Nostalgia is Never Out of Style
Say it isn’t so!!! Landmark Theaters has abruptly closed Seattle’s Seven Gables and Guild 45th.
Both places have served up an eclectic mix of indie films, foreign imports, and avant-garde flicks, stirred together with new releases—since well before I was born.
The photo above is of the Seven Gables, and the one above that is of me in the theater’s sitting room. Built in 1925 in Seattle’s U District – that’s short for “University of Washington” for all of you nonnatives – it become known as “the house above the Italian restaurant.” And I’m sure you can guess why. Well, the Italian eatery is still there, but the graffiti-covered building across the street featured in the pic below isn’t.
This history of this edifice is typical of the Seattle culture. When it was marked for demolition, local teens, college students, and graffiti artists converged. The kind-hearted developer and community-minded police indulged their desire to make it a shrine to creativity before bringing in the wrecking crew. The spray-paint brigade brought me into their fold for a photo shoot, and my dad clicked the shutter. That’s him in the pic above.
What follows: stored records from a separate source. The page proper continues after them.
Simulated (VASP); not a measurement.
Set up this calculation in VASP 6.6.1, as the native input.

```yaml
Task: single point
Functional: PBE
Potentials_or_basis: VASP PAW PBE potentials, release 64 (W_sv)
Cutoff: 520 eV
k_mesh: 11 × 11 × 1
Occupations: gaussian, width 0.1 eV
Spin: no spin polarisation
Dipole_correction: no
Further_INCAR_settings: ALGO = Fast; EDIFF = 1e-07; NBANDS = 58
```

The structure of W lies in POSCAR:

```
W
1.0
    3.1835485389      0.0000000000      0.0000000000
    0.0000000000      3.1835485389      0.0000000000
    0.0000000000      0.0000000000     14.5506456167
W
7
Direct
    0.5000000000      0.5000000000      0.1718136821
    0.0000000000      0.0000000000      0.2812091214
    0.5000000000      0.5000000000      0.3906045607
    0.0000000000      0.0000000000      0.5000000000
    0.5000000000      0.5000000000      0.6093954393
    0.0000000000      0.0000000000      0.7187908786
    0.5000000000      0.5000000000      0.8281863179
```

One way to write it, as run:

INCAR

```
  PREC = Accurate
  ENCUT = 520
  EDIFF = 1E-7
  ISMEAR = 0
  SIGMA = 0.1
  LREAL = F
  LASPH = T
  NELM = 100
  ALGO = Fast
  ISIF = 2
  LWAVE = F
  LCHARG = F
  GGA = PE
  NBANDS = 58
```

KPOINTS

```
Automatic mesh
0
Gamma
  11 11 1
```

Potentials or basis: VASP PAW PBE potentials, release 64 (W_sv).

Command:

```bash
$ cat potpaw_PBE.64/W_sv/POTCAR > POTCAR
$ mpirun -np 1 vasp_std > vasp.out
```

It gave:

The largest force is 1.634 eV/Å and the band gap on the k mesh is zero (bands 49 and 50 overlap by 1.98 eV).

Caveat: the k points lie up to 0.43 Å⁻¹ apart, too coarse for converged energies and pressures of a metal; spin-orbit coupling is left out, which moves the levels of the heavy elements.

The pic above is of the Guild 45th. It was built in 1919, in Wallingford, just west of the Gables. Francis Ford Coppola has often chosen the Guild for test-audience screenings.
You might think life is over for the Seattle lover of laissez-faire theater. Well, we still have the Grand Illusion (below), host to people like Quentin Tarantino, and others who walk on the wild side, as well as beat poets, professors, tech entrepreneurs, and hedge fund managers. Basically, Seattle makes room for everyone.